During his interaction with school students across the country on Teachers’ Day, Prime Minister Narendra Modi said if a girl is educated, the entire family is educated. The PM’s emphasis on girls education was the manifestation of an urgent need to improve the female literacy ratio in the country.
Figures revealing increase in number of literates in the country from 2001 to 2011 speak volume about the status of female literacy. In 2001, female literacy rate was 53.67 and it could only increase up to 64.64 in 2011. While in the case of males, literacy rate was already 80.89 in 2011.
Similarly, if we analyse the data separately in different states, we will get the same scenario in all the states, specially northern states like Uttar Pradesh, Bihar, Rajasthan, Madhya Pradesh and others.
For over 40 years now, UNESCO has been celebrating International Literacy Day by reminding the international community that literacy is a human right and the foundation of all learning. The importance of observing International Literacy Day is the need to mobilize public opinion in favour of the struggle against illiteracy. According to Human Development Report-2003-UNDP, it is estimated that there are 879 million illiterate adults in the world, of which two-third are women.

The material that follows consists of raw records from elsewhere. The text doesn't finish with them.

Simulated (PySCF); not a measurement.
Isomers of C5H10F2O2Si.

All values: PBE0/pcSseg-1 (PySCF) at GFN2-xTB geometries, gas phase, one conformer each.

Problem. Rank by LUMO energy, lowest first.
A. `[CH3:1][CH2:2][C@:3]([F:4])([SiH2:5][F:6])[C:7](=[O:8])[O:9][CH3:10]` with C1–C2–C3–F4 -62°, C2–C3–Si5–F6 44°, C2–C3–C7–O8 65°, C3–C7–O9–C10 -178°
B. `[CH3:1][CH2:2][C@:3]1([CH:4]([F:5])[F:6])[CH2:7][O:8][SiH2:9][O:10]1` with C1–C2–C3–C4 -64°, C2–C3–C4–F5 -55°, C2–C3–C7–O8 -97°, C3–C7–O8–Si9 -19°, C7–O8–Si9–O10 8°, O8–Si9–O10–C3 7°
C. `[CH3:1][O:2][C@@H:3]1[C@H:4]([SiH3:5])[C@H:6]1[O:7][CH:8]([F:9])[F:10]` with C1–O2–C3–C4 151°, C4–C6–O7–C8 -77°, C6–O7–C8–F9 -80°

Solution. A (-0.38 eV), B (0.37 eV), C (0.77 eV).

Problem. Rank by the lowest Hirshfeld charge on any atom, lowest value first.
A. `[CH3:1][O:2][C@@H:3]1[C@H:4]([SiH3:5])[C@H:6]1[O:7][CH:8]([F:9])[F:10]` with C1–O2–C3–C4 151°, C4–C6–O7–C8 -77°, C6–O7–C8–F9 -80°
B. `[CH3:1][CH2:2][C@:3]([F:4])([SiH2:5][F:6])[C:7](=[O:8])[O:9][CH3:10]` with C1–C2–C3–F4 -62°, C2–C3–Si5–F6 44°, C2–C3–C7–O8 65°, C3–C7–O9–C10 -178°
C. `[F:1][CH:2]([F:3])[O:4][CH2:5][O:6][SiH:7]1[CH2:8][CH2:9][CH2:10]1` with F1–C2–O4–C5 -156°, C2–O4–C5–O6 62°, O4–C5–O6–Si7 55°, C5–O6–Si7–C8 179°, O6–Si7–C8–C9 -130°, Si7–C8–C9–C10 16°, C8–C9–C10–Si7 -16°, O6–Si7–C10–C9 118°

Efforts towards eradication of illiteracy started receiving worldwide attention, particularly from international organizations including UNESCO. On the 8th September, 1965, the World Congress of Ministers of Education met in Tehran to discuss the problem for the first time at international level. Since then, this day has been declared as the International Literacy Day by the UNESCO at its 14th Session in November, 1966.